PORT-AU-PRINCE (Reuters) - Floods and mudslides killed at least 13 people in Haiti over the weekend, raising fears about the vulnerability of survivors of the January 12 earthquake, officials and aid workers said on Monday.
Haiti’s civil protection agency said four people died when floodwaters triggered by torrential rains swept through Les Cayes, a port and the country’s third-largest city located on the southern coast about 100 miles (160 km) west of the quake-shattered capital Port-au-Prince.
“At one point, people had to climb on the roofs of their homes ... Les Cayes was flooded by more than 60 percent,” Joseph Yves-Marie Aubourg, the government’s representative in the region, told Reuters.
Four more people were killed in nearby Cavaillon, four in Saint Louis du Sud and one in Aquin, the civil protection agency said. Three people were missing and close to 3,500 were evacuated from their homes, it added.
The January 12 Haitian earthquake wrecked large parts of heavily populated Port-au-Prince and surrounding towns, but also damaged towns to the south and west in the Caribbean country, the poorest state in the Western Hemisphere.
Haiti’s government says the quake, described by some experts as the deadliest natural disaster worldwide in modern times, may have killed up to 300,000 people and left more than a million homeless.

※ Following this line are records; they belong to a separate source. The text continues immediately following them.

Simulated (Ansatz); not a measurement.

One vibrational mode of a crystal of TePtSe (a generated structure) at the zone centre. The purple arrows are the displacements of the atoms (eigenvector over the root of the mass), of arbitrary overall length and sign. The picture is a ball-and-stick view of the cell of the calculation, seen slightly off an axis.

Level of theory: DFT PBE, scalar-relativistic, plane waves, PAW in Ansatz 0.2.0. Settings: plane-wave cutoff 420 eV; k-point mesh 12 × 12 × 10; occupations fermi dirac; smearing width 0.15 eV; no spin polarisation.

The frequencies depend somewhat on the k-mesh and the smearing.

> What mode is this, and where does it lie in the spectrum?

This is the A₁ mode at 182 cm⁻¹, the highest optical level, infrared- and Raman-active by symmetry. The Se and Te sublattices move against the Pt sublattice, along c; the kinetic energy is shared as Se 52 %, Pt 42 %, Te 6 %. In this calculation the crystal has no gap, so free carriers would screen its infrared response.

As the start of the annual rainy season looms in March and the risk of floods and mudslides rises, an international relief operation is racing against time to improve shelter conditions for hundreds of thousands of quake victims who are camped out in the streets and open spaces in the capital and other towns.
The weekend rains drenched the survivors’ encampments.
The International Federation of Red Cross and Red Crescent Societies (IFRC), which is coordinating the shelter improvement effort, said nearly 40 percent of the estimated 1.3 million homeless and displaced had so far received shelter materials of some kind, including tarpaulins, tents and shelter toolkits.
But many survivors were still sheltering in flimsy, homemade tents and huts, vulnerable to rains and floods.
“The early floods ... in Les Cayes are a sharp reminder that the very significant disaster-preparedness effort we started after the 2008 hurricanes will have to be expanded and adapted,” said Iain Logan, IFRC’s head of operations in Port-au-Prince.
Some 3,000 people were killed when deadly hurricanes raked the impoverished country in 2008, according to the government. The Atlantic hurricane season starts on June 1.
“We face an almost unique set of circumstances generated by a catastrophic quake, a rainy season, and a hurricane season, one after the other in rapid succession,” Logan said.